This is a cool feature, and is one of the prime example of what Spark's tight integration of various libraries can enable (in this case Spark Streaming and MLlib). It was originally designed by Jeremy Freeman to handle workloads in neuroscience, which IIRC was generating data at 1TB/30mins.
Is it true that this doesn't support dynamic values of k? That is, the algorithm isn't adaptive to a changing number of clusters? That said, I suppose for some small range of k values, you could do this trivially by tracking them all and picking the best.
This is a common question for me: how to determine dynamically the number of clusters (including the splitting / merging). I've looked into jenks breaks, but it also seems to require a cluster number.
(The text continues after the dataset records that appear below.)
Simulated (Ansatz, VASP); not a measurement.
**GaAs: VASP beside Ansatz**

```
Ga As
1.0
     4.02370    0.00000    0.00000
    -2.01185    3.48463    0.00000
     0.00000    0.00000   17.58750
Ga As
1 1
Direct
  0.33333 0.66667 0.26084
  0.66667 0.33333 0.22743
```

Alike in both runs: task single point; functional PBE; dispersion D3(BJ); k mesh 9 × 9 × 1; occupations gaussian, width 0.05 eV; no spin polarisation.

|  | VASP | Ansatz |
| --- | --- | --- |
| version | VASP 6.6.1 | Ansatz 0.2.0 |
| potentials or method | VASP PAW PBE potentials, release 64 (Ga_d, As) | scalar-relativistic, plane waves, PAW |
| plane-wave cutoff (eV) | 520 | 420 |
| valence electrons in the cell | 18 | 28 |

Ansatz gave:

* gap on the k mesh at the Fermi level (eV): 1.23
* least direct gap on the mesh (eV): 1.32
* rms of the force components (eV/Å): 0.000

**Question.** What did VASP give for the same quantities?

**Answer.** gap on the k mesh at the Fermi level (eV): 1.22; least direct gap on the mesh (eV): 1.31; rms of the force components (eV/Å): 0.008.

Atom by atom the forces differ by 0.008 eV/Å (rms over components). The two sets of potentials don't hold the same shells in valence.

One common approach is to look for the elbow in the curve <metric> vs K (number of clusters). This is essentially finding the number of clusters after which the rate of information gained/variance explained/<metric> slows. I believe it's possible to binary search for this point if you can assume the curve is convex.
a general drawback of k-means. You have to select the k. In practice you try a range and see how well they summarize your data (e.g. leave one out cross validation).
You could do that here too, just have a range of k. If only there were a streaming leave-one-out cross validation for k-means to complement this approach ...
(it is possible to do this in a streaming style, see LWPR)
I understand that's a drawback of k-means. I was just wondering if this was something that Spark solved natively. Looks like the answer is no for the time being. Thanks for the pointer to LWPR :)